However, Mrs. Call did raise a triable issue of fact whether her transfer of assets and execution of the promissory note were the product of duress, undue influence, or overreaching by the defendant bank (see 805 Third Ave. Co. v M.W. Realty Assoc., 58 NY2d 447 [1983]; Austin Instrument v Loral Corp., 29 NY2d 124, 130 [1971]; Adams v Irving Natl. Bank of N.Y., 116 NY 606 [1889]; Matter of Wilomovsky v Caples, 172 AD2d 615 [1991]; Polito v Polito, 121 AD2d 614 [1986]; Gerstein v 532 Broad Hollow Rd. Co., 75 AD2d 292 [1980]). Mrs. Call stated in affidavits and testified at her deposition that, just prior to her transferring assets and executing the promissory note, she first learned not only of the counterfeit check and the corresponding $74,000 debt, but also that her husband had been the victim of prior lottery scams which had resulted in losses of approximately $130,000. Further, the bank manager yelled at her, and told her that wired money had to be repaid “immediately” or the bank manager would lose her job and there would be “big trouble,” which Mrs. Call apparently understood to include the pursuit of criminal proceedings against Mr. Call (see Adams v Irving Natl. Bank of N.Y., supra; Triad Distribs. v Conde, 56 AD2d 648 [1977]). This, she asserted, exacerbated her concerns about the *526health of Mr. Call, who was then scheduled for an angiogram the following week. In light of this testimony and, inter alia, the fact that Mrs. Call had no direct liability for the $74,000 debt, there are triable issues of fact whether her transfer of assets and execution of the promissory note were the product of duress, undue influence, or overreaching by the defendant bank.

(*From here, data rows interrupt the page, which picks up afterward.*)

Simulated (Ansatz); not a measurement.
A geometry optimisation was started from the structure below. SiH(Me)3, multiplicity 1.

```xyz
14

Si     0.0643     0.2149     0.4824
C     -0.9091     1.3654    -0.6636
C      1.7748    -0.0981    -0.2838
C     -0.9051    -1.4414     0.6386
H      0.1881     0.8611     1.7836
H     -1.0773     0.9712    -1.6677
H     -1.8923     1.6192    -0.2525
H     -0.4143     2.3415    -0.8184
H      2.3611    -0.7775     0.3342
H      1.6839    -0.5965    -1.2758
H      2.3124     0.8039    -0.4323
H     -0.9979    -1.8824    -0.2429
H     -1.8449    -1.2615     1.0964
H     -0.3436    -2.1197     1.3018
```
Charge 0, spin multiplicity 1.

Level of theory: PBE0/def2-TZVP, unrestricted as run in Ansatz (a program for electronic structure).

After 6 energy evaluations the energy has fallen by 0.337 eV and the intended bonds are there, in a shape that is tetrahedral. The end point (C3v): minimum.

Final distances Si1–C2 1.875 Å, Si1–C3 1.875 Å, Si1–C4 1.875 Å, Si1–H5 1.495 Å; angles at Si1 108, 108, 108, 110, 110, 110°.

Mr. Call is not similarly situated. Given his prior victimization or victimizations by lottery scams, of which he obviously had knowledge, and the clearly suspicious manner in which the subject check came into his possession, Mr. Call was or should have been aware that the check might not be honored. This would provide one explanation why Mr. Call deposited the check in the Chester branch of the defendant bank, which was an approximately 20-minute drive from his home, when another branch of the bank, at which a manager with knowledge of his prior victimization in a lottery scam worked, was “an easy walk” away; and why he sought to wire transfer money from the check the very day of deposit, a request, given the out-of-state origin of the check, which everyday banking experience would suggest was unlikely to be honored if scrutinized. Further, Mr. Call clearly had direct liability to repay the wired money as the owner of the account into which the money was paid and the person who drew funds on the check. In sum, Mr. Call failed to raise a triable issue of fact that his transfer of assets and execution of the promissory note were the product of duress, undue influence, or overreaching by the defendant bank.
Finally, we note, the plaintiffs did not allege a cause of action sounding in negligence (see generally Putnam Rolling Ladder Co. v Manufacturers Hanover Trust Co., supra at 348-349). Ritter, J.P., S. Miller, Luciano and Townes, JJ., concur.